Adam Riggio: They’re Not Our Doughnuts Anymore, Son
Written By: Adam Riggio
There’s nothing more Canadian than a coffee and a doughnut at Tim Hortons, maybe a croissant or a muffin if it’s breakfast. That’s what most all of us growing up in Canada learned.
It was never a lesson. There was no teacher in our school houses talking about how important Tims is to the Canadian people as one of the material factors binding the country together. There were no boxes of Timbits for me back in elementary school that we’d rip open, with the sleek sound in the background of the older boys’ skates carving blade-thin curves in ice. The “Canadianness” of Tim’s is something that we absorbed growing up in Canada, as we grow up into any belief or value set in our community.
But that image of Tim Hortons as the heart of the Canadian hearth falls short of today’s reality, and always had its darker sides.
A Base in Small Town Canada for Owners in Rio de Janeiro
Tim Hortons has actually been a Brazilian company for several years now. In 2014, the corporation was bought by a conglomerate called Restaurant Brands International (RBI). RBI is a holding company owned and controlled by 3G Capital, one of Brazil’s leading hedge funds.
Often at the time, news of this purchase was explained in mainstream media as Tim Hortons being bought by Burger King. Burger King and Popeyes are also owned by RBI, and now make with Tim Hortons the three flagship brands of that company. But 3G, through RBI ultimately control what all these companies do. Whether that explanation was a genuine common mistake in reporting, or a public relations ploy to keep 3G’s role relatively quiet, I don’t yet know.
The hedge fund’s plan to expand its three brands internationally, especially to China (中华), is behind many of the changes in the style of Tim Hortons’ menus. The experimental doughnut designs, and menu additions like banana bread are elements of that plan: Canadian markets provide customer feedback on whether those experiments are worthy of store shelves in 中华 (China), while patriotic attachment to Tims itself means that even the most grotesque such experiments will not hurt the customer base.
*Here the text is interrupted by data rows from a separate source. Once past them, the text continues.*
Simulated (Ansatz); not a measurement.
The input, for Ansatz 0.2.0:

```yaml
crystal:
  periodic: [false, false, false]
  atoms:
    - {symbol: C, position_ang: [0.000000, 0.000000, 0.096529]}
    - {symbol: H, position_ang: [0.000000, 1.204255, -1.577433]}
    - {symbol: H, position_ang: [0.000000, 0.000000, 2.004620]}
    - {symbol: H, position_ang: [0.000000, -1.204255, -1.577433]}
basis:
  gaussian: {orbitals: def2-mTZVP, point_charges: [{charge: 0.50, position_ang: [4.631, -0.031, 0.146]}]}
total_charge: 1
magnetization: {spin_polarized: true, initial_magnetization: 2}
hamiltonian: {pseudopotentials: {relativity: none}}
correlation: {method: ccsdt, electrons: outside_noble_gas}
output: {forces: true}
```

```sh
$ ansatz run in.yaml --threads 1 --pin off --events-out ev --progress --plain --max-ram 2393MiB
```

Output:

A Volatile Economy Threatens Canada’s Favourite Fast Food
The problem that Tim Hortons faces as a company going forward is that patriotism seems to be its only market advantage left. The brand is squeezed from multiple directions. Having once held a nationwide lockdown on convenience food, the rise of app-based delivery has undercut their sales considerably in only five years. As well, rising minimum wages and wholesale food costs have been corroding margins for several years.
Wage issues in particular have resulted in a serious loss of popular faith in Tims as a brand. Many Tim Hortons franchise owners responded to increases in Ontario’s minimum wage by cutting staff positions, benefits, and breaks. Franchisers themselves are often painted as greedy, but that’s another trope to let 3G Capital off the hook for their own plans to maximize short term profit yields from RBI-owned companies.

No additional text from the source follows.